For the second test, we start to see the inefficiency of the scroll test made clearer. Both the Mac and Windows machines ran the observer test with much the same results as before. For the scroll event test, the scripting gets more bogged down to complete the tasks given. The Mac jumped to almost a full second of scripting while the Windows machine jumped approximately to a staggering 3200ms.
For the third test, things thankfully did not get worse. The results are roughly the same as the second test. One thing to note is that across all three tests the results for the observer were consistent for both computers. Despite no efforts in efficiency for the observer tests, the Intersection Observer outperformed the scroll events by a strong margin.
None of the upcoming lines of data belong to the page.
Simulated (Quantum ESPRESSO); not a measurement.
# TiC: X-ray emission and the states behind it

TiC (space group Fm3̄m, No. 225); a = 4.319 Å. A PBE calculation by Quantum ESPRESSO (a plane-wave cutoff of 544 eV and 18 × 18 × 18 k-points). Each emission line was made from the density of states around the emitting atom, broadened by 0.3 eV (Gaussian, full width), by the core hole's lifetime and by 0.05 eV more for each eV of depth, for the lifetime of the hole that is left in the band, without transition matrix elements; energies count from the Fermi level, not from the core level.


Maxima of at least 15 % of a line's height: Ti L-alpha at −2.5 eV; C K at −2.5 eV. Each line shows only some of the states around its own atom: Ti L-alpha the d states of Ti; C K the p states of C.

So, after my non-scientific testing on my own two machines, I felt I had a decent idea of the differences in performance between scroll events and the Intersection Observer. I’m sure with some effort I could make the scroll events more efficient but is it worth doing? There are cases where the precision of the scroll events is necessary, but in most cases, the Intersection Observer will suffice nicely — especially since it appears to be far more efficient with no effort at all.
Understanding the intersectionRatio property
The intersectionRatio
property, given to us by IntersectionObserverEntry
, represents the percentage of the target element that is within the boundaries of the root element on an intersection change. I found I didn’t quite understand what this value actually represented at first. For some reason I was thinking it was a straightforward zero to 100 percent representation of the appearance of the target element, which it sort of is. It is tied to the thresholds passed to the observer when it is created. It could be used to determine which threshold was the cause of the intersection change just triggered, as an example. However, the values it provides are not always straightforward.
Take this demo for instance:
See the Pen
Intersection Observer: intersectionRatio by Travis Almand (@talmand)
on CodePen.
In this demo, the observer has been assigned the parent container as the root element. The child element with the target background has been assigned as the target element. The threshold array has been created with 100 entries with the sequence 0, 0.01, 0.02, 0.03, and so on, until 1. The observer triggers every one percent of the target element appearing or disappearing inside the root element so that, whenever the ratio changes by at least one percent, the output text below the box is updated. In case you’re curious, this threshold was accomplished with this code:
[...Array(100).keys()].map(x => x / 100) }
I don’t recommend you set your thresholds in this way for typical use in projects.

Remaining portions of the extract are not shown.